Why bloggers are more interesting than newspaper columnists


Today marks the fourth anniversary of this blog and as is my custom I want to reflect on the nature of blogging and, briefly, my own blog.

When I began, I never thought that I would write so much. I have written over a thousand posts and a million words. I also did not anticipate the form that it would eventually take, which was a cross between op-ed type essays and long form articles that I broke up into multi-part series with each episode an op-ed sized chunk. One such series of posts formed the basis of a book The Case of God v. Darwin: Evolution, Religion, and the Establishment Clause that will be published later this year and some others will form the basis of future books and articles.

But enough about me. I want to talk more about blogging and bloggers in general and their influence on the national political scene. There is no question that they are here to stay and are going to play increasingly important roles.
About three years ago I was on a local PBS TV talk show called Feagler and Friends, along with the then editor of the Cleveland Plain Dealer. The topic was the role of blogs and the future of newspapers. I predicted on the show that while there would always be a need for old-fashioned reporters and reporting, newspaper columnists like Dick Feagler himself were an endangered species because there was absolutely nothing that they offered that was not available, in superior form, on blogs.

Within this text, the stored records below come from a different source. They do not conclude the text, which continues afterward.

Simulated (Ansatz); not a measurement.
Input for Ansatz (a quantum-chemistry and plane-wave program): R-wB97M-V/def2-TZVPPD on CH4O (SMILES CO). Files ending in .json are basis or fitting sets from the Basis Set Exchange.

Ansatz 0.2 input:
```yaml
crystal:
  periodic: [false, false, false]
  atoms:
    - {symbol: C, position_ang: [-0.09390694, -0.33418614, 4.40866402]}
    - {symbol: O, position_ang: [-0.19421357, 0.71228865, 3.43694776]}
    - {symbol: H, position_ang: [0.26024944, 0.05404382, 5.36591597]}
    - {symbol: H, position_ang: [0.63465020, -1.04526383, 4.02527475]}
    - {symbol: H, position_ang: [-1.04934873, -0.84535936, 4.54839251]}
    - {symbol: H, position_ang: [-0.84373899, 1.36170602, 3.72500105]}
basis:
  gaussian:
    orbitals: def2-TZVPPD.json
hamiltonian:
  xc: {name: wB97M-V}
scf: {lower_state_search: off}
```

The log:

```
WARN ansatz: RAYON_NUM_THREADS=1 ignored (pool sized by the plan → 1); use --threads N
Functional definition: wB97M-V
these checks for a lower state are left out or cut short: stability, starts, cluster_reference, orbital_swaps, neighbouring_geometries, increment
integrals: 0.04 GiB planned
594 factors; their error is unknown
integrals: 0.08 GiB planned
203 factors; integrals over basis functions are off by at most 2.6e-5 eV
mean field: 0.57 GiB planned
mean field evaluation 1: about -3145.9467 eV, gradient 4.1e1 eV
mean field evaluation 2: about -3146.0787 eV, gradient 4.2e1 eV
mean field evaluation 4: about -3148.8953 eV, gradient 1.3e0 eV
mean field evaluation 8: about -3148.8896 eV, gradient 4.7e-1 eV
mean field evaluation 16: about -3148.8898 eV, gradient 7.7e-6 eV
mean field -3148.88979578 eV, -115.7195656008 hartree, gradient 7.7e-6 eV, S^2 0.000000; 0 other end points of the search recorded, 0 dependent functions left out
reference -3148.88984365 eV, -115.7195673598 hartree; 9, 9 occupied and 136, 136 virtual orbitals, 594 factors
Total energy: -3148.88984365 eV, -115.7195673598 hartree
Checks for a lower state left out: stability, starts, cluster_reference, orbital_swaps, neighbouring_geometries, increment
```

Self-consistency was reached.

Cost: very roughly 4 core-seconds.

I think it is already apparent that that prediction is coming true. Bloggers provide far more varied, interesting, and incisive commentary than traditional media columnists.

It is not hard to understand why. Newspaper columnists are usually former reporters who are ‘rewarded’ for their long service by being given regular space on the editorial pages. They are people who have ‘paid their dues’ to the industry. But paying their dues means more than merely learning their craft. It also means that they have internalized the one party pro-war/pro-business mindset that characterizes the mainstream media. They have either learned to think within the narrow spectrum of respectable opinion that requires not questioning that basic assumption or they have left the business. But bloggers are freed from going through that filtering system.

Take for example, Glenn Greenwald’s take on how the Democratic leadership colluded with the administration to approve the warrantless wiretap program. The kind of analysis he makes and the conclusions he draws is not the kind that would be commonly found amongst the standard columnists because they have internalized the need to maintain a façade of fierce partisanship between the two parties, and the thought that they collude to deceive the public would not even occur to them or if it does they would keep silent. Greenwald would never have risen through the ranks of newspapers with his willingness to express such views.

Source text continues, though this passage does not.